Let $R(n)$ be the $n$th record gap between primes; $R(n)=\mbox{A005250}(n)$ in OEIS.

The paper arXiv:1709.05508 conjectures, among other things, that $$ R(n) = O(n^2) \tag{1} $$ and, more specifically, $$ R(n) \le n^2. \tag{2} $$

(The heuristic reasoning in arXiv:1709.05508 is based on (a) Cramer's conjecture and (b) a conjecture that record prime gaps occur more often than records in an i.i.d. random sequence of comparable length.) From computations, we know that the first 77 record (maximal) prime gaps (between primes below $10^{19}$) do satisfy $(2)$.

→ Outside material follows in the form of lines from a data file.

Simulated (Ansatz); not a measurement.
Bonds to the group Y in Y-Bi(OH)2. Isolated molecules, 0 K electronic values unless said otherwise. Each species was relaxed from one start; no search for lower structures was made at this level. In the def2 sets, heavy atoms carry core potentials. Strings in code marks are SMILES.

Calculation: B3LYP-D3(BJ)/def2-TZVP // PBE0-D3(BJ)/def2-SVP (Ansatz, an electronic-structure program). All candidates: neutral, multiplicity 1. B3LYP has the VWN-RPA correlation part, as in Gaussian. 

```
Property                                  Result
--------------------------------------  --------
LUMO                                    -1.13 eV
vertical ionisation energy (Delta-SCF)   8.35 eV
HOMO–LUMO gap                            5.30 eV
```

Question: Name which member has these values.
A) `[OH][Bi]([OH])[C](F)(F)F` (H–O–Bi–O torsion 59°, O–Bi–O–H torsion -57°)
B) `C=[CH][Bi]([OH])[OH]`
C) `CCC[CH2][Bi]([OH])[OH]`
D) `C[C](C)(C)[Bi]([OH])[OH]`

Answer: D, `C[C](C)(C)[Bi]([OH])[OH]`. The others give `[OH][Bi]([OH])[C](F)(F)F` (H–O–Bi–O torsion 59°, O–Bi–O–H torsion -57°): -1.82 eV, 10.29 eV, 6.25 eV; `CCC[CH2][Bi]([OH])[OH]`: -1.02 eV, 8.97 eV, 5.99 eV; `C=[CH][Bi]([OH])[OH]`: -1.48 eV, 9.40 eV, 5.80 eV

Can we reasonably say that $(1)$ and $(2)$ are true by accident (and therefore not amenable to proof)?

**Edit:** Many thanks @Gerhard and @reuns for your insights!
Based on more thinking, I am now sure that *in Cramer's probabilistic model of primes* we can prove:
with probability 1, the true order of magnitude of the $n$th record prime gap is $O(n^2)$ (I haven't found a reference yet, though).
So, Gerhard's assessment below would mean that the true order of $n$th record gap between ordinary primes is less than that for Cramer's probabilistic primes.